In the past three years, Naomi Lauter has made her way to 64 different American cities, many of which do not roll readily off the tongue when accompanied by phrases such as “vibrant Jewish community.”
The average Bay Area resident might be surprised to learn, however, that flourishing Jewish communities exist outside of Los Angeles, Chicago, South Florida and New York, said the 71-year-old Lauter, an AIPAC national community consultant. She’s found out as much on her trips to locales such as Nashville; Charleston, W. Va.; and Asheville, N.C.

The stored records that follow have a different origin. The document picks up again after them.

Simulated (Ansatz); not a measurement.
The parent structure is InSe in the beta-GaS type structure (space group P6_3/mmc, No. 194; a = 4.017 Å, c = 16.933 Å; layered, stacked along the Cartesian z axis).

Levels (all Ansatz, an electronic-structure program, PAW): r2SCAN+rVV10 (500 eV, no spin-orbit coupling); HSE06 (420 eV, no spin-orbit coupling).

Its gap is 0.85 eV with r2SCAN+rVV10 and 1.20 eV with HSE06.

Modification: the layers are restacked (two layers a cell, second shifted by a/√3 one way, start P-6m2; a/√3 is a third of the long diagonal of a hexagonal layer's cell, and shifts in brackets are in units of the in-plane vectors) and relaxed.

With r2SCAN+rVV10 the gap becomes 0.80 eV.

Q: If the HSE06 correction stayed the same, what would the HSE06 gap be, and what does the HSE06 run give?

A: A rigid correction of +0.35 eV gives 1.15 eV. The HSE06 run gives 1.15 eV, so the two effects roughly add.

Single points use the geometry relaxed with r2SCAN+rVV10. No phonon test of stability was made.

“You don’t expect it when you go to a place like Asheville,” about which novelist Thomas Wolfe said he couldn’t go home again. “The town supposedly has 1,300 Jews,” she said. “They have two synagogues with 500 and 600 families in each one. And they have a federation and a Jewish community center. And they’re very pro-Israel.”
After serving as the Pacific Northwest regional director of AIPAC, the pro-Israel lobby, from 1983 to 1998, Lauter retired — for about two minutes. At the behest of AIPAC National Director Howard Kohr, Lauter took her show on the road.
In the past three years, she has helped to establish 15 AIPAC offices around the country and bolster grassroots support in dozens of others.
“She’s got a knowledge base of American and Israeli politics and an institutional knowledge of what works. She’s built these systems over and over again. It’s easy for her,” said Elliot Brandt, Lauter’s successor as AIPAC regional director in San Francisco.
“That woman has more passion and drive than anyone I know. Her famous expression when we all left the office at 11 at night was ‘take the rest of the day off.'”
Lauter is pleasantly surprised at the thriving Jewish communities she has come across in her travels off the beaten path.
In Greensboro, N.C., she boasts, a day school serves more than 3,000 students and 40 percent of the local federation’s money heads overseas. Allentown, Pa., whose factory closings were chronicled in a Billy Joel song, now features a thriving day school and federation. An Israeli turns up in almost every town she visits — even in Arkansas.
Just as mountaineer George Mallory ascended Mount Everest “because it’s there,” Lauter visits the Jews of three-stoplight towns “because they have congressmen.”
“Sometimes, the people in small communities have more of an effect on members of Congress than places where there are thousands of Jews,” said Lauter, who, other than an impromptu three-day layover in Boston, has not altered her travel plans because of September’s terrorism.
“They become closer, more influential. If you look at the history of Jews in small American towns, they’ve succeeded at work, and been involved in the community at large, and know many people in the community. So it’s just natural for them to be involved in politics as well.”
The notion of taking AIPAC’s message to locales other than the big city is one Kohr backs to the hilt. He’s equally adamant that Lauter is the perfect person for the job.
“The key to the success of the pro-Israel movement in this country is developing relationships in all 435 congressional districts in the country. That’s what Naomi does,” he said.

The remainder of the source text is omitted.